We had a nice return last week, with a couple of good things leading in the slop at Randwick and hanging on. The Witherspoon precedent may just have some legs!
Peter V’landys could have claimed Saturday’s The Everest as the highlight of his career, until this spring.
Now he’s got the trifecta – The Golden Eagle in opposition to Melbourne’s second biggest race day, as well as his suggestion that the Melbourne Cup and the southern spring carnival be put back on the calendar.
That’s unmatched as a destructive contribution to Australian racing.
The Racing NSW boss might have noticed 2009’s Shocking was the last Australian-bred winner of the Cup and it’s doubtful whether we’ll see another one.
That’s truly shocking. Prince of Penzance in 2015 was the last Australasian-bred winner but wasn’t 100-1 for nothing, although a couple of good judges backed it.
V’landys might have noticed the winner of Saturday’s Group 1 Ladbrokes Stakes – formerly the Caulfield Stakes – Cape of Good Hope couldn’t place in Group company overseas.
Another British import, Master of Wine, won a staying race in Sydney on Saturday.
He might have noticed Cox Plate favourite Avilius is already a multiple Group 1 winner here but its best run overseas was a Group 2 second place behind Cracksman. Here Avilius exceeds and excels.
Now Winx has retired, Australia struggles to get a Group performer that can run a metre past 1600m. It’s left to aged performers like Black Heart Bart and Happy Clapper to defend national honour.
And even the aged import Hartnell and his undistinguished fellow English arrival Best of Days have won Group 1 1600m events.
So it goes on. The once-2600m Metropolitan, now 2400m, was once the time-honoured Monday second leg of the Sydney spring double. It was a race for tough, often great stayers. Now it’s tacked on to Epsom Day.
The now 2400m and once time-honoured Brisbane Cup is a last-race afterthought on Stradbroke day. The Perth Cup is now 2400m. The Gold Coast Magic Millions staged as an 1800m Stayers’ Cup.
Races past 1600m are full of overseas handicappers. The reason? Australia doesn’t breed stayers anymore. It’s cheaper to buy imports.
The Golden Slipper for two-year-olds is now a grand final. A colt wins and its stud career is assured. Winners Vancouver and Capitalist didn’t win as early spring three-year-olds before being packed off to stud. Rinse and repeat.
No more Slipper winners who train on, like Sky High, Fine And Dandy, Baguette and Manikato, at a time when Australia could produce top-class sprinters, milers and stayers.
Now the Slipper winner is out of mind as soon as the race is over.

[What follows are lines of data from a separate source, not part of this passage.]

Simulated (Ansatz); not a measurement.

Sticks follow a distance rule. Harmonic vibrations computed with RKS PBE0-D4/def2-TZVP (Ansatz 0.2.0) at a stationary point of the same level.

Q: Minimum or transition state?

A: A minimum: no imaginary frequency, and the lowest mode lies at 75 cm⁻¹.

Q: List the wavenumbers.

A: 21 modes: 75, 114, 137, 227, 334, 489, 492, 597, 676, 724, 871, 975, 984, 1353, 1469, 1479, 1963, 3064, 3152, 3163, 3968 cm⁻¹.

The Everest is the culmination of this sprinter-sprinting sire mania.
A Slipper future winner, if a colt, might stagger on to the Everest but his stud value is already established. That would be a risk. Better to breed a Everest contender.
Dual winner of the first two Everests, Redzel, is a good-class Group 1 sprinter but any long-term racing enthusiast wouldn’t give him a start in a 20-horse Newmarket field gathered from the best sprinters of the last 60 years, nor in any best-of sprint anywhere else.
Not that any of the Hooray Harrys and Harriettes attracted to Everest Day would know or care, nor that sprinters aren’t similarly prized overseas and are unlikely visitors to Randwick.
Which leads to V’landys’ delayed Melbourne Spring carnival suggestion, which might attract more overseas 1600m-plus horses attracted by the easy prize money on offer.
Apart from such a programming’s effect on the Perth summer carnival, in the words of George Hanlon – the late, great trainer of cup stayers (sprinters and milers) – “horses are only human”.
They need spells. A delayed Melbourne spring would mean a delayed Melbourne autumn carnival, but with lesser effect on Sydney.
What will V’landys’ next suggestion be? The Melbourne autumn to be held after Sydney, and bugger the Adelaide carnival?
V’landys is causing damage. Critics might say his coming role as rugby league’s ARLC chairman, the source of endless headaches, will be fitting punishment and it won’t matter how much damage he may cause.
You can poison rugby league but you can’t destroy it. Administrators have been trying forever.
That’s what makes it the greatest game of all.